Your chunks are clean and well-cut. Now they have to become vectors, and the model that does that conversion — the embedding model — is the lens through which your entire system sees meaning. Pick a good lens and "cancel my subscription" finds the chunk about ending your plan even though they share no words. Pick a poor one and the same query drifts to whatever happens to use the word "cancel." The embedding model quietly sets the ceiling on retrieval quality, and most teams choose it the worst possible way: by copying whatever was at the top of a leaderboard the week they started.
This chapter is about choosing deliberately, proving the choice on your own data, and — the part nobody writes about — surviving the day you have to switch models without taking the system down. That last part will matter to you eventually, and you will be very glad to have read it before it does.
Embedding models vary along a handful of axes that matter far more than a single benchmark number. Knowing them turns "which model is best?" — an unanswerable question — into "which model fits my constraints?", which you can actually decide.
Here is the order I'd actually weigh these in for a typical project, and the reasoning behind it.

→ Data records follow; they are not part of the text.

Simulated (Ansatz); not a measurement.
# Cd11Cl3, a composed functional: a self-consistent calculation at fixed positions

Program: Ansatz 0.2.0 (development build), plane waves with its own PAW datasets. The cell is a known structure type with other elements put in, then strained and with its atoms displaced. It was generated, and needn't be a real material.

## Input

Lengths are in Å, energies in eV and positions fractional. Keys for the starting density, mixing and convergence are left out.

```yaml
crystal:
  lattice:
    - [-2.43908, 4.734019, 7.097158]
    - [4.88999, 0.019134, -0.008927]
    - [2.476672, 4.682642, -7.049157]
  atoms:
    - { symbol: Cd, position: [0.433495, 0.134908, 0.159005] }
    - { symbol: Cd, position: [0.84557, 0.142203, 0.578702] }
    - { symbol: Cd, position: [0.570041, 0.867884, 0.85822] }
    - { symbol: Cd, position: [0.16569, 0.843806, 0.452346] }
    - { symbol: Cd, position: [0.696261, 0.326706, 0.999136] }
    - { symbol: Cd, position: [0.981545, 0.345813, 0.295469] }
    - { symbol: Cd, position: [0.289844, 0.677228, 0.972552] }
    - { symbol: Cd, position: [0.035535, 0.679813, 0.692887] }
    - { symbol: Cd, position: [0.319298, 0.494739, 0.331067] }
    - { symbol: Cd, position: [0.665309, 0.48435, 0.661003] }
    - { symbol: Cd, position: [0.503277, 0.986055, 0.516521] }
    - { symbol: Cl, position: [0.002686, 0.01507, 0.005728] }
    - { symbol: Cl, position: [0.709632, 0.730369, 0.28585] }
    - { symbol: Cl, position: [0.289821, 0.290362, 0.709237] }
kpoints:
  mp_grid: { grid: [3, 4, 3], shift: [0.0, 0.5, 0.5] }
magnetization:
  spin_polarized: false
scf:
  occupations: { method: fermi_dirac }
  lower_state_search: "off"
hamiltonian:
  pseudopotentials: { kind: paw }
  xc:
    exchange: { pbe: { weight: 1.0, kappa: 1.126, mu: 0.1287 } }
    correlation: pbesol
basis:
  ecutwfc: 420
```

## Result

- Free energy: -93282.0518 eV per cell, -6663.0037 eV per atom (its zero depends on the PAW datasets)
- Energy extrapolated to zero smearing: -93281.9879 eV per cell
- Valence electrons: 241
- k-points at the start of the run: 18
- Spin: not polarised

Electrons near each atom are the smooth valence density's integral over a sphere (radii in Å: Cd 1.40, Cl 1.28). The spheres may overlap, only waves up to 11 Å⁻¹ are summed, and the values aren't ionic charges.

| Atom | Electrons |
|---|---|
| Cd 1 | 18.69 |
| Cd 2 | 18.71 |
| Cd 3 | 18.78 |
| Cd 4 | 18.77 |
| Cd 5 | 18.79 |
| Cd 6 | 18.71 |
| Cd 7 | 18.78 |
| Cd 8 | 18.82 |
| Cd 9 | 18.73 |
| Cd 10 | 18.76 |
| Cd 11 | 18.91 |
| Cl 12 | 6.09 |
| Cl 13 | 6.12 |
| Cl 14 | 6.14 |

| Priority | Criterion | Why it ranks here |
|---|---|---|
| 1 | Domain & language fit | A model that understands your domain's words beats a higher-ranked general model every time. This is the axis that moves retrieval quality most. |
| 2 | Hosting & privacy | If your data can't leave your network, half the options vanish regardless of score. Decide this early; it eliminates whole branches. |
| 3 | Cost at your volume | Embedding fifty million chunks, then re-embedding on every change, adds up. API per-token pricing vs the fixed cost of self-hosting flips depending on scale. |
| 4 | Dimension | Affects storage and search speed. Higher isn't better past a point; it's just more expensive. Pick the smallest that holds your quality. |
| 5 | Leaderboard score | A useful tiebreaker and a sanity check — not a decision. Benchmarks measure performance on their data, not yours. |
My take. The MTEB leaderboard is genuinely useful for one thing: ruling out models that are simply weak. A model in the bottom third is probably not worth your time. But among the top, say, fifteen, the leaderboard ranking tells you almost nothing about how a model will do on your contracts, your tickets, your code. The rank differences up there are smaller than the noise introduced by your own domain. Use the leaderboard to make a shortlist, then ignore it and measure.
You do not need a research-grade benchmark to choose a model. You need fifty real questions from your domain, each paired with the chunk that actually answers it, and a loop that measures how often each candidate model retrieves that chunk. Here is the whole thing.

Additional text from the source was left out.